Cloud Security Alphabet Soup: Making Sense of a Crowded Security Market

Part 1 in a series on cloud security solutions: Choosing the right solution for securing your cloud and hybrid environments can be complicated. The market is an alphabet soup of acronyms, and it's hard to tell what you'll get from one product to the next or from one vendor to another. That complexity can lead to gaps, confusion, tool sprawl, and weakened defenses. 

To help you make sense of the current tooling landscape, we're going to dig into individual product categories, explaining what they are, what they do, and their strengths and weaknesses. We'll also compare cloud-native network detection and response (NDR) to those products and show you where NDR provides similar or complementary capabilities.

What is a Cloud Workload Protection Platform (CWPP)?

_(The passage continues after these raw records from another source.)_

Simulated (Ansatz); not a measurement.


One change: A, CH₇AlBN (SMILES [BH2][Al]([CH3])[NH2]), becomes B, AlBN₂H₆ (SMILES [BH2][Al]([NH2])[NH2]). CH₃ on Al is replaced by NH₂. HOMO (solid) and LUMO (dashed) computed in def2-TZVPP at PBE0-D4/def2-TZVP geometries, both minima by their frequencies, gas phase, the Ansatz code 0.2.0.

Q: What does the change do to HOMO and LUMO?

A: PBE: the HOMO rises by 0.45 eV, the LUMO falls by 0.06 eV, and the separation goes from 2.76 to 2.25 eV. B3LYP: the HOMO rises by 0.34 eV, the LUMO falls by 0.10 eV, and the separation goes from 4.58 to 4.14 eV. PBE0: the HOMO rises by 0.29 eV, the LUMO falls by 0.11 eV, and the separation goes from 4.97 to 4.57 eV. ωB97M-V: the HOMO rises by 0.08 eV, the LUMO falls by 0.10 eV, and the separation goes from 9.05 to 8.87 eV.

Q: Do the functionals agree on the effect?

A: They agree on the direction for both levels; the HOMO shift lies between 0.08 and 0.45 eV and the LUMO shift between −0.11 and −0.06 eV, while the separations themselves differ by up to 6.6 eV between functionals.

The answer to that question is right there in the tool's name: CWPPs were designed to protect cloud workloads from attacks. CWPPs check for vulnerabilities in static code, perform system hardening, and identify workload misconfiguration, all of which can help to reduce security risk. Use cases can include system file integrity monitoring, application whitelisting, host-based firewalling, patching and configuration management, anti-malware scanning, and endpoint threat detection and response.

How do CWPPs Work?

Typically, CWPPs are agent-based tools that typically use a combination of tactics to secure cloud workloads, including network segmentation, system integrity protection, host-based intrusion prevention and detection, and anti-malware capabilities. Although they provide security at a workload level, CWPPs do not offer coverage at the data or application layer. When defending containers, CWPP tools exclude runtime security, a crucial component of advanced threat detection and response.

How Does NDR Compare to CWPP?

Network detection and response (NDR) tools take a network-based approach to securing cloud workloads, including containers. Every workload uses the network to communicate, making network data the ultimate source of truth for cloud-focused security analysts, incident responders, and forensic investigators. Although network-based tools have been used for on-premises security for years, in the past it was often difficult to gather network data in cloud environments. With the introduction of network taps from major cloud service providers (CSPs) as well as third-party packet brokers, much of the friction and complexity previously associated with NDR in the cloud has been removed. And, unlike log- and agent-based data, network data can't be turned off or modified.

While NDR and CWPP share some capabilities, there are also major differences. CWPPs do a good job of securing compute instances and monitoring risk, and many support multiple IaaS providers and other cloud environments, but they are not built to monitor and analyze all network traffic flowing within your cloud environment. Additionally, NDR solutions offer decryption and runtime security, things most CWPP tools lack. Finally, NDR platforms can provide security at the data and application layers, a major differentiator between them and CWPP tools.

NDR and CWPP: Better Together

Although NDR and CWPP can be viewed as competing security categories, they can also play well together. NDR products excel at visibility and threat detection inside the perimeter, which allows security teams to investigate and respond to advanced threats that make it past CWPP tools. NDR tools can also detect and alert on lateral movement and supply chain attacks that evade CWPP tools. This defense-in-depth strategy only makes cloud environments more secure. And with best-in-class NDR solutions, it's possible to combine on-premises and multicloud security together in the same user interface, enhancing advanced threat defense in hybrid environments.